C Judging from your work, you seem to be quite twisted.

IR We've been working on brands that call for it, teenager things. Starburst and Skittles, Nike. But Nextel and Fedex aren't so dark. Where it's appropriate, we like to do it.

SV Then again when we were at Wieden, I always had this feeling that we were somehow a little different. We tended to try to inject dark slightly off center humor. There were times, I thought, maybe I don't fit in here, because other people were doing Nike in a totally different, more traditional, cool way.

C How did you come up with Nextel's "Office"? It' one of our all time favorites.

IR It comes straight out of the product. It makes you more efficient, so the next step was, if you had extra time, how would you squander it? Then it's a race to find the dumbest, funniest thing for people to do. We kill ourselves over examples before we pick one. Maybe there are people for whom it's natural to say "I've got the idea!" We're not like that. We make the teams come in with lots of examples too. We put them through what we put ourselves through.

SV And once you come up with an idea, you leave it behind immediately. If you start investing everything into it, it's so limiting. And I think we try to teach our teams that as well, to stop early. Quite often, I think you'll find you're going to come across something that's even better.

C Now that you're at TBWA-known for the disruption process-do you incorporate that into how you work?

IR Definitely in candy. So much of candy advertising seems the same-a lot of CG fruits, vibrant kid-like colors. Skittles had some historical elements attached to it already-a rainbow, something magical-so we wanted to do a more contemporary version of that but put it in a more real world setting.
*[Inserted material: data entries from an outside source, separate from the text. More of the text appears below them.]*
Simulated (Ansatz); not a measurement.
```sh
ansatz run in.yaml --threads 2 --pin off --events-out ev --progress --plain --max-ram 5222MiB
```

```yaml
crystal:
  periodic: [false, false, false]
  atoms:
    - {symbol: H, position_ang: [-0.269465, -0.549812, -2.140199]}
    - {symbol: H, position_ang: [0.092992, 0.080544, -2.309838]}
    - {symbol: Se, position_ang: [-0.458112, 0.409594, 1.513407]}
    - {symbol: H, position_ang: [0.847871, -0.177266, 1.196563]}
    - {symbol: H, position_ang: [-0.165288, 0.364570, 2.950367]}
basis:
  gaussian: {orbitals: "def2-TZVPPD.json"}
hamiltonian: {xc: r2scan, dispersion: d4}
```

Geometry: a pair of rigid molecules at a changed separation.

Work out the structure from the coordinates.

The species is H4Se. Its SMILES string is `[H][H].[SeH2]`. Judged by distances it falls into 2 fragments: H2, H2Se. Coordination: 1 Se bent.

SV The idea of the rainbow kind of sounds a little corny, but the brand had personality and I think if we would have wiped it out entirely, it would have been a mistake. I think the client appreciated that we didn't come in guns blazing and say, "All wrong!" I think that's a good way to start a client relationship.

C Is it easy to create for a young demographic?

IR Since our sense of humor never progressed past the 8th grade, I guess in that sense it's easy. In another sense, it's hard because this group of people is more cynical than others and they don't like to feel like they're being marketed to.